Liability-Driven Investing
Liability-driven investing (LDI) is a portfolio construction method that reverses the usual approach: instead of building a portfolio and hoping returns are adequate, you begin with a fixed set of known or projected obligations and structure assets to meet them with high certainty. The goal is not maximum returns but reliable cash flow alignment.
The inverse of traditional asset allocation
Most investors start with capital—a pot of money—and ask: “How should I allocate this to grow it?” They choose bonds, stocks, and alternatives based on risk tolerance and return expectations. Liability-driven investing flips this logic. You start with obligations—a stream of promised payments due on specific dates—and ask: “What assets will I need to fund this?”

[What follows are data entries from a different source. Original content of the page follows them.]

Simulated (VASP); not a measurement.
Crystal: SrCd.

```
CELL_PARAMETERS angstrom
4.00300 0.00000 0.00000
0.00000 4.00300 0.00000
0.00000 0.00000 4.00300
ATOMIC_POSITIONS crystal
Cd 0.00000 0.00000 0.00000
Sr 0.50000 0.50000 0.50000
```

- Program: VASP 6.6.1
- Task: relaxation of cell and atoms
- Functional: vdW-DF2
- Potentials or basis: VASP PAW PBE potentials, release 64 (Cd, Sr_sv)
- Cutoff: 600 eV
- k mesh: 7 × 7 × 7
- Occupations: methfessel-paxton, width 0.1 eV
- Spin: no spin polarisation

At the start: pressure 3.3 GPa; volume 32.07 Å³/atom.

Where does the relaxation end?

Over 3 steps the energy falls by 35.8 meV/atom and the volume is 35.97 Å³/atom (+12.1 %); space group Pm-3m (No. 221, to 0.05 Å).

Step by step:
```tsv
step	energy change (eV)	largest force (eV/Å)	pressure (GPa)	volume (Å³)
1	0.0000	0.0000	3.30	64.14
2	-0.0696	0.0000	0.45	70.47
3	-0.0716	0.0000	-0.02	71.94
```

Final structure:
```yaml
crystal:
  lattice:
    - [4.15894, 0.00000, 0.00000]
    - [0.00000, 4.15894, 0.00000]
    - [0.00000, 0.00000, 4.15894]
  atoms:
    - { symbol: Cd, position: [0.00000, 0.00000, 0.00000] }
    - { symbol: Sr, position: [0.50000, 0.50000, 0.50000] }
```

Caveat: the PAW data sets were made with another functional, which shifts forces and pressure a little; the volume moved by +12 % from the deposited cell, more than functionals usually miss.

A pension fund manager, for example, knows that retirees will demand £50,000 per year starting in 2030 and continuing until death. The manager’s job is not to beat a benchmark but to ensure that money is available. A young individual might know they will need £200,000 for a child’s university education in 15 years. A life insurer knows it must pay out claim settlements on known policy maturity dates. In each case, the liability is the constraint; the portfolio is the solution.
This distinction is crucial. In traditional investing, you tolerate occasional underperformance and hope long-term returns will exceed your needs. In LDI, accepting that risk is often a luxury you cannot afford. If a pension manager falls short in year one, the fund cannot simply “catch up” by outperforming later. Beneficiaries need their cheques on schedule.
How cash flow matching works
The simplest form of LDI is cash flow matching (or “dedication”). You buy a portfolio of bonds and other fixed-income instruments maturing precisely when you need to pay out money.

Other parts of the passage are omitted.